I spoke to a global group within my organisation this past week. One of the questions they asked is how we were able to make decisions with such speed for our CMP1 development.
The answer is counterintuitive for some.
We achieve speed through having clear layers with delegation, ownership responsibility, and escalation paths well understood.
It is tempting to view lack of project structure as faster and more organic, but it is more effective to do the work up front to allow the team to work at speed.
Examples in practice:
An organisation in the meeting complained CMP design was reviewed at every organisational layer, causing delays, escalating cost, and frustration. Every manager was once a specialist and will always be tempted to give input. Their collective wisdom should go into design principles so they can delegate everything else to the team. It is the role of the steering chairperson to stop the rest of steering if they step across their boundaries into micromanagement.
Large organisations often have parallel bodies whose approval is needed. While the on the ground work is managed by the project team, the responsibility to resolve conflicts should sit with steering. Any conflict with one of these bodies should be promptly lifted to steering. Top down conflicts cannot be managed from the ground up. Otherwise this can cause substantial delays. Examples may include design approval boards, legal, InfoSec, etc.

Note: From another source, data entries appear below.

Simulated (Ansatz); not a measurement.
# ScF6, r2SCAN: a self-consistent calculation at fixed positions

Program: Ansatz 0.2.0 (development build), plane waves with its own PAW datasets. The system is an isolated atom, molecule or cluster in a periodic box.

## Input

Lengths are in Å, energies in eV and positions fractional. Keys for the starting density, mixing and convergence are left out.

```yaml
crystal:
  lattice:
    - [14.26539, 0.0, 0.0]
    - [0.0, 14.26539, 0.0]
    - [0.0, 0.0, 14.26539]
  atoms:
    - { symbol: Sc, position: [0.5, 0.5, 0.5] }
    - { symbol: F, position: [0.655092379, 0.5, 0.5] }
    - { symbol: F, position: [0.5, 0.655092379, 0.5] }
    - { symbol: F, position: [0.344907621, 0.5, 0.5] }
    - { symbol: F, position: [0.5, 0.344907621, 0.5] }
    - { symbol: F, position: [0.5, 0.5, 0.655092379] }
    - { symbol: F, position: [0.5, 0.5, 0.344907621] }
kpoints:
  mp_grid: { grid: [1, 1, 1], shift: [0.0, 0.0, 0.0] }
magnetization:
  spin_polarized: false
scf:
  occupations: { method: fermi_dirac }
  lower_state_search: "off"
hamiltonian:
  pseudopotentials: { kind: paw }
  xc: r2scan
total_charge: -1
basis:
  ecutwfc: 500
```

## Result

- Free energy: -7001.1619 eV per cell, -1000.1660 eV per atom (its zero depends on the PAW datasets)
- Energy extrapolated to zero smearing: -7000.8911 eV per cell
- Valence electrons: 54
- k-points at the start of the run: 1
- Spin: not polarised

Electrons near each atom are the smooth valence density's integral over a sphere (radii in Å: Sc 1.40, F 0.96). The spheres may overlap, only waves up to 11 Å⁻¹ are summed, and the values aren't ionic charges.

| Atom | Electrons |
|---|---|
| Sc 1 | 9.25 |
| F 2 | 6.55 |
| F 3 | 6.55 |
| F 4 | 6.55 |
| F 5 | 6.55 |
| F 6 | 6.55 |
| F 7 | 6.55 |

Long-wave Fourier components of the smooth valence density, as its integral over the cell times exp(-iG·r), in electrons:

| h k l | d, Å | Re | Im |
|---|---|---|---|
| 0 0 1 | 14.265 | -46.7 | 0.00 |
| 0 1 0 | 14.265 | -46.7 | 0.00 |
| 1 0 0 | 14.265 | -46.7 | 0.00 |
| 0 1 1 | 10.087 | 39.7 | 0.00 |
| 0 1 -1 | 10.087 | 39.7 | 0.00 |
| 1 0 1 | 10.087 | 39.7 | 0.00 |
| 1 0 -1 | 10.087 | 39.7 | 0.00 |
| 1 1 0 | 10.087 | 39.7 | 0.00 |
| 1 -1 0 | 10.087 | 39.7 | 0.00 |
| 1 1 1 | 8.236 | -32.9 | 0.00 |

If steering does not agree principles before the project begins, the project often suffers from hidden disagreements which drive delay. The steering group must be aligned for a project to succeed, and principles ensure that alignment. If you do not have principles or alignment, differences get fought out in the project team, with generally poor results.
Good boundaries and project management principles are not overhead. They are essential for speed.
Customer Meeting Points
The point about top down conflict not being able to be managed from the ground up is so, so true. And the point that a steering group must resolve conflict - yes!